Re: [htdig] Questions about what's possible with ht://Dig...


Geoff Hutchison (ghutchis@wso.williams.edu)
Tue, 06 Jul 1999 15:39:47 -0400


Albert Lunde wrote:
> From what I've read so far ht://Dig seems like a pretty flexible spider;
> which could be configured to spider remote systems, or to access the local
> server directly.

Yes on both counts.

> It sounds like http://www.htdig.org/files/contrib/scripts/multidig.tar.gz
> might be useful for running a series of indexes on various servers.

That is it's intent. It also makes merging indexes fairly easy.

> (1) Is the only way to deal with queries across multiple indexes to combine
> the indexes with htmerge, or is there a way to query more than one index
> and aggregate the results?

There is currently not any was to aggregate indices. You must merge
them.

> (2) Can your data files be copied between systems (e.g. doing local
> indexing on one server, then copying with ftp or scp to another server for
> merging or searching)? I can think of several sorts of issues:
> - absolute path names
> - byte order or floating point across archtectures

Pathnames are never used in the databases. Byte order is a snag,
however, but you can use the standard Berkeley DB tools to dump the
database to a text file, then reload it on another machine. Not elegant,
but it works.

> (2) Is there a way to index all the HTML files in a directory tree,
> regardless of how they are linked, (or some other arbitrary list of files
> on the local system)?

Nope. It follows links, so if there isn't a link to it, it won't find
it. This way you can actually have "private" directories that aren't
indexed...

> (3) Is it feasible to use the ht://Dig spider with some different search
> and index software?

I don't see how you'd use it with a different indexer. The spider is the
indexer. Searching might be possible, but you're probably much better
off writing a wrapper in Perl, PHP or something else--I don't know of
anyone else who reads the ht://Dig database format.
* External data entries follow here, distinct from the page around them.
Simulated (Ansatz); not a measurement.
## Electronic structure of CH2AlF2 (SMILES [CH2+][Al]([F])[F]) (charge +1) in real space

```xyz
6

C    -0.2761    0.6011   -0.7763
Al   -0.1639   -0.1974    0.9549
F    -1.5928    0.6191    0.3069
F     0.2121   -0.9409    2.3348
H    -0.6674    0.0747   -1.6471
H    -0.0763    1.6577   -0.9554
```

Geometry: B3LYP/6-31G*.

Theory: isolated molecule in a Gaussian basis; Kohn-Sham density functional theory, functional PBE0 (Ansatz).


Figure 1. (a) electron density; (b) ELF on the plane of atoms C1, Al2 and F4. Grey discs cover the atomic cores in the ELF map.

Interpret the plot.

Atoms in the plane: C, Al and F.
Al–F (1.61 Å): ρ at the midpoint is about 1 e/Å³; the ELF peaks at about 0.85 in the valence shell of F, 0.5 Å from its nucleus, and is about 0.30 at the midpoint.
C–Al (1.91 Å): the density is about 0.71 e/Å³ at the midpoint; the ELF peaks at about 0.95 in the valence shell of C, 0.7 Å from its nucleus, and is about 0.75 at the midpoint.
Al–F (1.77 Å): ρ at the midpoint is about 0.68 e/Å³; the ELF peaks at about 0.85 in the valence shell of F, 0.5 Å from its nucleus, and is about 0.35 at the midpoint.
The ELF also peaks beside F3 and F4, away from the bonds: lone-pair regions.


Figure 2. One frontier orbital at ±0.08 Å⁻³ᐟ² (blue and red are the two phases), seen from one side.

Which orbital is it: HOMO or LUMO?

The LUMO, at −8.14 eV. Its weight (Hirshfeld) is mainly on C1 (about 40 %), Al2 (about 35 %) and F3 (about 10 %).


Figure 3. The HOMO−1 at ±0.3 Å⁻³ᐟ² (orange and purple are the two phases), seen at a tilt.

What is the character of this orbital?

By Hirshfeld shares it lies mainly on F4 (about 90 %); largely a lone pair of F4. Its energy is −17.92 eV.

> I guess the last two questions depend on what the interface is between the
> spider and indexing software: to what extent it is exported in a form that
> external software could be added or to what extent the whole package is too
> interconnected to pick apart.

You can add external parsers for different file formats. In 3.2, you'll
be able to add external transport protocol helpers, and hopefully
external "decoders" for decompression, decryption, etc. There are also
any number of wrappers in Perl and PHP, several of which may be found on
the contrib/ section of the website.

> If you'd care to comment on the pros or cons of any of this, I'd be interested.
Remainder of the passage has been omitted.